A different kind of deed
So yesterday The Legal Genealogist went through some basic kinds of land deeds to help a reader understand what to look for in the document to understand better what was going on in the underlying transaction.
We talked about warranty deeds and deeds of grant and quitclaim deeds.1
And, of course, as so often happens, there was one basic kind of land document that wasn’t explained — and it’s one that can leave people totally confused.
Because although it’s a deed, it’s not really a deed.
And it was reader Tonya Ferguson who was the one to raise the question: “In addition” to those other deeds, she asked, “can you explain how a deed of Trust works?”
But let’s be clear about one thing right off the bat.
A deed of trust really isn’t the same sort of beastie as those deeds we were talking about yesterday.
A deed of trust really is a variety of mortgage.

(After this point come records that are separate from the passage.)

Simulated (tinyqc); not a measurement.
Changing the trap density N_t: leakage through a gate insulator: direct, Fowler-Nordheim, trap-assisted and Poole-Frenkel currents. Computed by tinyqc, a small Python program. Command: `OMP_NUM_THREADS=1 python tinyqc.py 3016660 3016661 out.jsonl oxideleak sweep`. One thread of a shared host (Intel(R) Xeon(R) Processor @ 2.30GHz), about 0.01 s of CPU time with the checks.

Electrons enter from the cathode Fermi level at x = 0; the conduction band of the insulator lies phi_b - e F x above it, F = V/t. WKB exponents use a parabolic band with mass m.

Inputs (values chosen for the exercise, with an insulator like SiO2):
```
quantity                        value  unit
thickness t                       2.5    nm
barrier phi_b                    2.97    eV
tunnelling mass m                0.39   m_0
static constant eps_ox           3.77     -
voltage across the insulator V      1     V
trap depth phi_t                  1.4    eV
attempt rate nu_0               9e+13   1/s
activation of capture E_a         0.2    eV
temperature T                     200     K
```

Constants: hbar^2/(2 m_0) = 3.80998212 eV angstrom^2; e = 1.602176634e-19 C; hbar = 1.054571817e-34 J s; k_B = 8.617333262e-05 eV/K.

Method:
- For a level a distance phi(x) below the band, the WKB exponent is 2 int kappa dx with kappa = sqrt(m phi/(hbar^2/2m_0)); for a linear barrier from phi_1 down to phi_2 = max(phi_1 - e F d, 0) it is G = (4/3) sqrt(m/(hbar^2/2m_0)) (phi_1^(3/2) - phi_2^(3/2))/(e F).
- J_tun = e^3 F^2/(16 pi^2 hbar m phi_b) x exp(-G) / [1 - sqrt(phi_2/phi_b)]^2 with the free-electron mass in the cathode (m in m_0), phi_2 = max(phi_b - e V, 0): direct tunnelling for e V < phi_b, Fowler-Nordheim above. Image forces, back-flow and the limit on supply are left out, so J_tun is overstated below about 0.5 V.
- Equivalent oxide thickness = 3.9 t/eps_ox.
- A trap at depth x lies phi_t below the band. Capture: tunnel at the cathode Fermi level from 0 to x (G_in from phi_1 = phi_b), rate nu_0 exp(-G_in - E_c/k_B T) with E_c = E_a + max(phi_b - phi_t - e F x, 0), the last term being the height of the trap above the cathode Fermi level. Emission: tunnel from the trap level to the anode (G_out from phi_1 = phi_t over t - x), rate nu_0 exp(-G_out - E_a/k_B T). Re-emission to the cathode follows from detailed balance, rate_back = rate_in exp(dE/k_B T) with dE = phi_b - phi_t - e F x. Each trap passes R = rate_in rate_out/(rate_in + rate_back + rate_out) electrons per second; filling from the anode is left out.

When somebody has to borrow money and uses land as security for the loan, the fact that the land is security has to be documented in some way.
Some states document it in a two-party document that’s usually just called a mortgage: it’s a written promise to pay the amount borrowed when it’s due and, if it isn’t paid, the lender can take the property in an action called foreclosure and sell it to recoup the money.2 If the lender has to foreclose, the lender usually has to go to court.
But some states document in a three-party document, the deed of trust. In this form of mortgage, the borrower actually transfers title to the land to a third party, the trustee, who holds title on behalf of the beneficiary — the lender, but it’s all conditional.
If the borrower meets the conditions — that is, pays the money — then the trustee transfers title back to the borrower.
If the borrower doesn’t meet the conditions, then the trustee can go ahead usually without any court action and sell the land, giving the money to the beneficiary, the lender.3
In both cases, possession of the land stays with the borrower, and all that’s being documented is the debt and the fact that the land is security for the debt. The deed of trust form just makes it easier for the lender if the borrower doesn’t pay what’s owed.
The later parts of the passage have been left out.